Performance and Scale Data?

We’re looking to retool a few systems, one with a (fairly) high rate of events and another that is DDD but not currently very event sourced, but will be. EventStore appears as if it would address many of the functional requirements, but it isn’t clear from the documentation if it would be a great fit from a scale and performance perspective.

Before we go off and do an involved POC - has anyone published any information around scale and performance?

The higher event scale system might be characterized using some of the following:

Number of Events/Day: 200Mi

Eventing Rate: Current rate is ~ 2kps but hoping for more upside

Number of Streams: ~ 10Mi but will grow over time

Number of Categories: ~ 15 (possibly fewer), most activity would be from 2 or 3 categories

Number of different Services Consuming/Generating Events: ~ 10 service with 2-6 instances each so lets say fanout is 40

I understand the answer is always going to depend on a lot of things. I’d just prefer to avoid a time-consuming POC if EventStore is not going to be a good fit.

I’d appreciate anyone pointing me at anything that would be helpful.

EventStore can pretty easily do 2000/sec (hardware dependent). This is not really the problem …

At 200m/day no unpartitioned store will work well over time. You would be discussing > 50,000,000,000 events/year. The first goal should be some partitioning strategy. No?

Even if relatively small events say 500 bytes we are talking close to half a PB your first year at this rate.

Thanks, yeah there’d be some data management. A lot of the events become uninteresting after a short period of time.

I got some push back from a few devs when I demoed some of the basics, but they were conflating RabbitMQ write behavior with actual event instances.

Be very careful when saying “they become uninteresting” … I have rarely (as in essentially never!) found this to be true. I would plan instead on keeping all forever! The tradeoff is usually in raising access times based on age as opposed to getting rid of them. The thing is when they DO become valuable they often become MASSIVELY valuable. As an example what if I ran a db per week then archived that DB … hot for 4 weeks, warm for 8, then cold.

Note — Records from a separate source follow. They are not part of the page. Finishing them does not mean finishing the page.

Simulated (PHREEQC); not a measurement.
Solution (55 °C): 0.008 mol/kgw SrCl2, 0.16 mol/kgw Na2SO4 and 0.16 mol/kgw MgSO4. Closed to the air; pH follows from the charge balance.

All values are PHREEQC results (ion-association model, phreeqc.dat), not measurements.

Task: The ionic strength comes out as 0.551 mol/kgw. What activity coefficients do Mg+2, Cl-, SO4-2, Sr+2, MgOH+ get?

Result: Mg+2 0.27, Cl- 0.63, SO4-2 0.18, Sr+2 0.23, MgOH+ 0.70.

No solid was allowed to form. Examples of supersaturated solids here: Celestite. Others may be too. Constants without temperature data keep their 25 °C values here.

To be fair how much does a 20TB NAS cost? :wink: hint: less than $1000 :open_mouth:
https://www.amazon.com/Cloud-Ultra-Network-Attached-Storage/dp/B07179ZYH2/ref=sr_1_3?gclid=EAIaIQobChMIuJGH96uB5gIVDZSzCh1tzwXJEAAYAiAAEgLcq_D_BwE&hvadid=390257496928&hvdev=c&hvlocphy=9003227&hvnetw=g&hvpos=1t2&hvqmt=e&hvrand=9006223505792082124&hvtargid=kwd-302611396505&hydadcr=4233_9338993&keywords=20tb+nas&qid=1574546835&sr=8-3 .

That I could answer this question today (even though it took me two weeks to calculate) is often worth … millions. It doesn’t take much of a probability of this occurring to justify buying some $1000 NASes :slight_smile: This is especially true when we consider that we have a team of developers working on this so are likely spending > $5-10,000/day in development costs. If I can justify developers it becomes highly unusual to not be able to justify the storage.

I have literally seen only a single case in my career where this was not the case :open_mouth: The reason it was not the case was that the behaviour was changing so quickly that anything older than a week to a month was no longer worth looking at :open_mouth: “things work differently today” (think a new growing/quickly changing market like maybe a certain crypto-currency a few years ago …). Any guesses what the primary focus of this team was? :smiley:

Good point. When I said less interesting, my meaning was the operational database. Everything will end up in the data lake fior analytics and data science.

Keeping all events allow you to retroactively replay new projections made on new business insight. The context of most day to day is based around a couple weeks to a month-- that’s why people often think that keeping ALL events is not necessary.

This discussion was interesting enough for me to sign up with the group because I get the same kind of pushback and conflation when trying to get buy-in for event sourcing. First off, are we discussing Event Store or event sourcing? Because the RabbitMQ conflation sounds like there is also conflation between Event Store and event sourcing.

People often think a message broker alone is event sourcing. ES is still hugely misunderstood today regardless of technology all around us essentially adopting it. Blockchains, Redux-Sagas, etc. I argue that DDD is actually not as important as realizing that with event sourcing, you have implicit CQRS. You can have CQRS without ES, but cannot have ES without CQRS. Separating your read and write models + having your services communicate through a flat interface (events) is convenient for any infrastructure.

For analytics, imagine you had aggregated data sets that need to be computed and re-computed as commits flow in the db. You can use a combination of upsert or materialized views or triggers to achieve this. But with event sourcing, you just create a projection. In addition, you can replay this projection on historical data if you wanted to. Versioning data is another painful thing in SQL. With Event Store, you can just snapshot. Or if you rolled your own event sourcing, just rename your new events after a backup (as opposed to a versions table in SQL).

Of course this might actually not be anything new. I apologize if I went off-target. It just struck me as strange that RabbitMQ was conflated with Event Store.